Fulltext-search-like features without ElasticSearch, OpenSearch, Solr and such?

I've read in multiple sources that Apache TinkerPop isn't optimized for text search operations like partial string matching or Regex matching. A common "solution" seems to involve integrating the database with fulltext search engines like ElasticSearch or Solr. Is there another way of handling these kind of operations without adding another tool? I'm afraid this is getting way more complex than I wanted. Just some context, what I'm trying to do is filter nodes by one of their properties called legal_name, some similar to SQL SELECT * FROM customers WHERE legal_name LIKE '%John%', the query itself is of course more complex than that, but that Step is making it really nonperformant.
15 Replies
Bo
Bo4mo ago
There's an ongoing effort to add Couchbase (a storage engine that supports full-text search) to JanusGraph: https://github.com/JanusGraph/janusgraph/pull/4086
GitHub
4084: adds Couchbase as JanusGraph backend by chedim · Pull Request...
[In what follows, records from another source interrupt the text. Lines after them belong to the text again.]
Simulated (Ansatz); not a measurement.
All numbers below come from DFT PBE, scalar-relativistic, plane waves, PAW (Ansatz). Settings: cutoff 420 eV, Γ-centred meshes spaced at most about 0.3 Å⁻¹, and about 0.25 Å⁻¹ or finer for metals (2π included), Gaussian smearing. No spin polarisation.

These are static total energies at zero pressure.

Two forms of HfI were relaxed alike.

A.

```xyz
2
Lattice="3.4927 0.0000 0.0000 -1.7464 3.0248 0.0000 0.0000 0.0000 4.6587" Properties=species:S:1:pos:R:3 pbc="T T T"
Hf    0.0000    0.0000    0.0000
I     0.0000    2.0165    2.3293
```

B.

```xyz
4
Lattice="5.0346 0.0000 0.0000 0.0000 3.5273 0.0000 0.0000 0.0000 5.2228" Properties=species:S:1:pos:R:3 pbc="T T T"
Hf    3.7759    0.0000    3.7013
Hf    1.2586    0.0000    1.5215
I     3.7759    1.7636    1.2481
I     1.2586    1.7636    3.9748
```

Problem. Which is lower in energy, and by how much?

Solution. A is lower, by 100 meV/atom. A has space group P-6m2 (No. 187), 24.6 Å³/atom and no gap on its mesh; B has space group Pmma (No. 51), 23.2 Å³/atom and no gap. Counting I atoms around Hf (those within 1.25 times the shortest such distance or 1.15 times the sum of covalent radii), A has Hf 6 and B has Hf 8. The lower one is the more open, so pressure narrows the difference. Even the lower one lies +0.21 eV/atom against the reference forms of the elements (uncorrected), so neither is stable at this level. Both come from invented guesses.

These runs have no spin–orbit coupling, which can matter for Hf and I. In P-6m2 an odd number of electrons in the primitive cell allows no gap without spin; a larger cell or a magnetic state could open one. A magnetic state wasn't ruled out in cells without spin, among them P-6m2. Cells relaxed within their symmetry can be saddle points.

Issue #4084 This PR adds couchbase JanusGraph backend and search. The backend is in alfa stage and is not yet recommended for production use. All the dependencies for the backend are either already...
Gil
Gil4mo ago
that would make it support fulltext search right out of the box?
Bo
Bo4mo ago
seems so
triggan
triggan4mo ago
TinkerPop, by itself, is a framework. So the provider that implements the framework would need to implement things such as text search indexing. That being said, there was an addition made to TinkerPop 3.6 to provide extensions in the form of call() steps. https://tinkerpop.apache.org/docs/3.6.0/dev/provider/#_call https://github.com/apache/tinkerpop/blob/d174572f3fa3d8ff01e628dab18493e13359a632/gremlin-core/src/main/java/org/apache/tinkerpop/gremlin/structure/service/Service.java#L41-L51 This likely gets overlooked, as the documentation for this is pretty light. There is, however, a reference implementation of implementing a regex based search by creating a "service" and using the related call() step: https://github.com/apache/tinkerpop/blob/d174572f3fa3d8ff01e628dab18493e13359a632/tinkergraph-gremlin/src/main/java/org/apache/tinkerpop/gremlin/tinkergraph/services/TinkerTextSearchFactory.java You could use that as a the basis for creating a service that makes a remote call to something like OpenSearch.
GitHub
tinkerpop/tinkergraph-gremlin/src/main/java/org/apache/tinkerpop/gr...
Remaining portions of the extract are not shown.